In the same way, in order for the gasifier 30 to keep its operation temperature and pressure required by gasification reaction, it is necessary that amount, temperature, or rate of char 29, oxygen-containing gas or oxygen 32, optional steam 33 and gasification product gas 37, as well as parameters of the second lock hopper system are adjusted, one or more or even all of them are adjusted to reach the above purpose. For example, The amount of the above oxygen contain gas or oxygen 32 could be about 10-30 weight %, preferably about 15 weight % the char 29 on the basis of pure oxygen, meanwhile the amount of the above steam 33 could be 800-1200, preferably 1000 cubic meter/ton of the char 29.

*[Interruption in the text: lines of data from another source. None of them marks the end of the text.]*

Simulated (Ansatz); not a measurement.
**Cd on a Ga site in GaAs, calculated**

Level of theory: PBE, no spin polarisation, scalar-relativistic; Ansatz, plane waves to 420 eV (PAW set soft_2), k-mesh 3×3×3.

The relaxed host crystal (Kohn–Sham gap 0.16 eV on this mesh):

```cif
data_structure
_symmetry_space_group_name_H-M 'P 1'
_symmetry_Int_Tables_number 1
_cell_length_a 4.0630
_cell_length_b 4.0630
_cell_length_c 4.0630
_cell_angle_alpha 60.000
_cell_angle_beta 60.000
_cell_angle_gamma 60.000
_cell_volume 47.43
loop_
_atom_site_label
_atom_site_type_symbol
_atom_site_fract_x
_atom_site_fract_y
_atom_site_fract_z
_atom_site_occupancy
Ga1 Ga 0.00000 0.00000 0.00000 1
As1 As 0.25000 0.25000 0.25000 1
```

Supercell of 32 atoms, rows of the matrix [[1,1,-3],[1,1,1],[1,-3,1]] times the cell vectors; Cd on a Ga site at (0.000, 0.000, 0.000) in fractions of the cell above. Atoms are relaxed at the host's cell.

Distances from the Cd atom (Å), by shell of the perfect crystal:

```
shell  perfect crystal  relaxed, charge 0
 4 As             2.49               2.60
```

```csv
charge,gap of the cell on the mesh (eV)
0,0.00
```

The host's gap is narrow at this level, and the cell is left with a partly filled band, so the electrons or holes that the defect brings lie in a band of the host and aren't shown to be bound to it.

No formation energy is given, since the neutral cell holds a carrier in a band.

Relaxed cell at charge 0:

In addition, in order to feed the finely divided and optional dried coal into the pyrolyzer 20, and feed char 29 into the gasifier 30, the pressure in the first lock hopper system 2 land the second lock hopper system31 should be higher than or same as the operation pressure in the pyrolyzer 20 or the gasifier 30 respectively.

As shown in Figure 2, as the substitute of first exemplary embodiment according to the present invention, the recycled syngas 43-i.e. portion of the final syngas 24 from the tar recovery unit 23 could be fed into the quench unit 40 for quenching or partially quenching the gasification product stream 37 via line 44 of recycled syngas 43 meanwhile water also could be optionally fed into the quench unit 40 for quenching or partially quenching via water line 41. The recycled syngas 43 could be pressurized by a gas compressor 42 and have temperature about ranging of room temperature - 250 ^°C before entering into the quench unit 40. By the effect of the recycled syngas 43 and /or water, the temperature of the syngas 48 from the quench unit 40 could be decreased into about below 950^°C from 1200-1600^°C. As shown in Figure 4, according to the second exemplary embodiment according to the present invention, a system for producing solid, liquid and gas products from coal is provided. The difference between the above first exemplary embodiment or its substitute and the present second exemplary embodiment is that the second lock hopper system 31 is replaced by a slurry tank 55 and pump 57 connected to the above slurry tank 55. Water could be fed into the slurry tank 55 to form water-char slurry together with char 29, the water -char slurry could be further pressurized by the above pump 57 and then could be fed into the gasifier 30. Water for slurry tank 55 could have the temperature about ranging from the room temperature to 150°C, in some specific cases, the pressurized water could be applied, and its temperature would be much higher than 120^°C .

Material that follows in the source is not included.